Write a Helm chart for an application#

Argo CD manages applications in the Rubin Science Platform through a set of Helm charts. Which Helm charts to deploy in a given environment is controlled by the values.yaml and values-environment.yaml files in /environments.

The applications directory defines templates in its templates directory and values to resolve those templates in values.yaml and values-environment.yaml files to customize the application for each environment. For first-party charts, the templates directory is generally richly populated.

Here are instructions for writing a Helm chart for a newly-developed application. If you are using an external third-party chart to deploy part of the application, also see Adding an external Helm chart.

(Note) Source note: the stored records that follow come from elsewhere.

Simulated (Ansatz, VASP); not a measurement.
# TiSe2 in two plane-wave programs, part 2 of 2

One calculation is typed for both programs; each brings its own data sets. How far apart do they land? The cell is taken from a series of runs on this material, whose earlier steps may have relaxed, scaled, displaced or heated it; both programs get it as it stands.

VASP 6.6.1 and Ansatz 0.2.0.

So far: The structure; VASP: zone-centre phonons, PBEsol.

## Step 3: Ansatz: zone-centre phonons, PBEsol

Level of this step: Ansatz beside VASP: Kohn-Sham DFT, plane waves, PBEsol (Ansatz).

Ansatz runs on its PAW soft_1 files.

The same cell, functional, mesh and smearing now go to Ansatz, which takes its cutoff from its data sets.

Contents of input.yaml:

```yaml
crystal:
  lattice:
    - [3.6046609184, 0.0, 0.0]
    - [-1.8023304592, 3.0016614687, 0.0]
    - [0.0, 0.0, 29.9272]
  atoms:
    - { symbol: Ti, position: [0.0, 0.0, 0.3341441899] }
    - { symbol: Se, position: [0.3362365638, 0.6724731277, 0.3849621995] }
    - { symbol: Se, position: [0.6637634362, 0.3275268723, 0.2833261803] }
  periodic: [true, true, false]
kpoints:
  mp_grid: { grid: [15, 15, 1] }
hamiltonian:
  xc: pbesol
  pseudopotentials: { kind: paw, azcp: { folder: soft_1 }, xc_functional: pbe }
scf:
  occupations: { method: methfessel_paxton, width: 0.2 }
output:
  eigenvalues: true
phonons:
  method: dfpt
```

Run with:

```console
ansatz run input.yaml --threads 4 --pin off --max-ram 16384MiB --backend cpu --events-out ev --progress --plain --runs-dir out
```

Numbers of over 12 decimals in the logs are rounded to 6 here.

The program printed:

In some cases where there is a lot of internal duplication between multiple Phalanx applications, those applications should share a subchart that encapsulates that duplication. See Sharing subcharts between applications if you think that may be the case for your application.

Start from a template#

Ensure that your local Phalanx development environment is set up following the instructions in Setting up a Phalanx development environment.

Then, create the files for the new application, including the start of a Helm chart:

phalanx application create <application>

Replace <application> with the name of your new application, which will double as the name of the Helm chart. The application name must start with a lowercase letter and consist of lowercase letters, numbers, and hyphen (-).

By default, this will create a Helm chart for a FastAPI web service. Use the --starter flag to specify a different Helm chart starter. There are two options:

web-service

Use this starter if the new Helm application is a web service, such as a new Safir FastAPI service. This is the default.

empty

Use this starter for any other type of application. This will create an empty Helm chart, to which you can add resources or external charts.

You will be prompted for a short description of the application. Keep it succinct, ideally just a few words, and do not add a period at the end.

Write the Chart.yaml#

After the previous step, there will be a new Helm chart for your application in applications/application. A basic Chart.yaml was created by phalanx application create. A few additional fields need to be filled out.

Chart versioning#

For charts that deploy a Rubin-developed application, set appVersion to the application’s Docker image tag (which is typically the version tag). For charts that do not deploy an application (for example, charts that are only used to manage subcharts as described in Adding an external Helm chart), delete the appVersion field.

Note

The chart also has a version field, which will be set to 1.0.0. This field does not need to be changed. The top level of charts defined in the applications directory are used only by Argo CD and are never published as stand-alone Helm charts. Their versions are therefore irrelevant, so we use 1.0.0 for all such charts.

Write the Kubernetes resource templates#

Put all Kubernetes resource templates that should be created by your chart in the templates subdirectory. See the Helm chart template developer’s guide for general instructions on how to write Helm templates.

Three aspects of writing a Helm chart are specific to Phalanx:

  • Some values will be automatically injected by Argo CD in the global.* namespace. See Values injected by Argo CD for more information.

  • All secrets must come from VaultSecret resources, not Kubernetes Secret resources. You should use the value of the global.vaultSecretsPath configuration option followed by a slash and the name of your application. Phalanx’s secret management requires that you use a Vault secret with exactly this name. global.vaultSecretsPath will be injected by Argo CD with the correct value for the environment in which your application is deployed. See Define the application secrets for more information about secrets.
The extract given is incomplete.